#13260
Posted 13 April 2014 - 07:37 AM
This year sucks ass. I've about given up on the workstation side of things now, it's as stable as I can get it but it's still a pieceashit, Intel were clearly on crack when they released the Core chips. I turned my efforts towards the bike but having now twice replaced everything involved in actually driving the wheel the problem of the whole thing skipping in third gear is not going away. I can't afford a new hub, nor am I likely going to be able to in the foreseeable future. I'm currently broke to the point that I have to put water on my cereal as I can no longer afford milk, seriously have to cut back on cigarettes and probably use the internet less as that's a rather huge bill every month.

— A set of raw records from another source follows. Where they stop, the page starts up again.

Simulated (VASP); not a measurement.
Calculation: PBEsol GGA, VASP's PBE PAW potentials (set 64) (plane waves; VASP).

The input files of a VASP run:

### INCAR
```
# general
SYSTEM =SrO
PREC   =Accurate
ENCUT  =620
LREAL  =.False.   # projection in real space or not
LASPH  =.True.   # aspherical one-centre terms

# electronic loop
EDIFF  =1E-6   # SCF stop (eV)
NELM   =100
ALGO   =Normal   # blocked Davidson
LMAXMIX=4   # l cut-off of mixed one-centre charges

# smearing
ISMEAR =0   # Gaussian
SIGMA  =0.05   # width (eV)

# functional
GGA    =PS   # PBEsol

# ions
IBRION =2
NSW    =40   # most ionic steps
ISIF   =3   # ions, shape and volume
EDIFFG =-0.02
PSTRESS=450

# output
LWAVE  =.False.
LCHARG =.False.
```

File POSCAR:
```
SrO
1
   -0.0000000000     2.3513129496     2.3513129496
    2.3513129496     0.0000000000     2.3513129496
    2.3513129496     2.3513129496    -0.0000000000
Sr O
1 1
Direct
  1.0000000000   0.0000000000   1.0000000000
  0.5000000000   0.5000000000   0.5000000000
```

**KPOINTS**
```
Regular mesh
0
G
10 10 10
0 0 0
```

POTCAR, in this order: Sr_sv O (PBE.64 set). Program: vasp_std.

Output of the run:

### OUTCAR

I'm about one inch from having a breakdown because everything in my life constantly fucks up and anything I try to do to make it better also fucks up and makes it worse. I also lost my temper properly for the first time in years yesterday and destroyed a chunk of my kitchen, this was the result of a chain of events that unfolded over the day. The first major thing to bother me was that finally after years and years of being ignored by women I'd actually started talking to one, only exchanging text messages, eventually no replies arrived and it seems she isn't talking to me anymore. Most of my life has been rejection so I don't give a fuck about that, but lack of manners pisses me off, I'd be happier if I was simply told to fuck off. Some electronics broke, that happens a lot these days, they're getting old and the failures are simple, I just can't afford to fix them. Then my last remaining friend comes around, constantly fucking rubbing it in how he has a great fucking life now, he can throw money around, his life is getting better and better, same thing as everyone else I used to know, pisses me the fuck off, I'm smarter than everyone I knew and I worked a lot harder than them for nothing whilst everyone told me I'd amount to nothing. Do understand I'm happy for him, but I know it's inevitable he's not going to speak to me much longer because that always happens once people go off into the workplace, get some money and whatever else. I tell him to shut the fuck up but he just keeps going, probably want's me to be even more depressed, it's clear he doesn't give a fuck. He's lecturing me on how great his life is as it's dawning on me I'm going to be struggling to eat next week and I enter the kitchen to get myself a meal only to find I've run out of a few things that I can't afford. That was the final straw for me, I remember shit about it, all I remember past that point is standing in the back yard squeezing my head with my hands, shaking violently and yelling at nothing in particular, felt like I wasn't really there, then I discovered my kitchen was trashed and nobody was around. I've been to the doctor but there's no help for me, shit is set to get worse and there's nothing I can do about it. Obviously there's also nobody to talk to about it, so I'm just venting here to make myself feel better.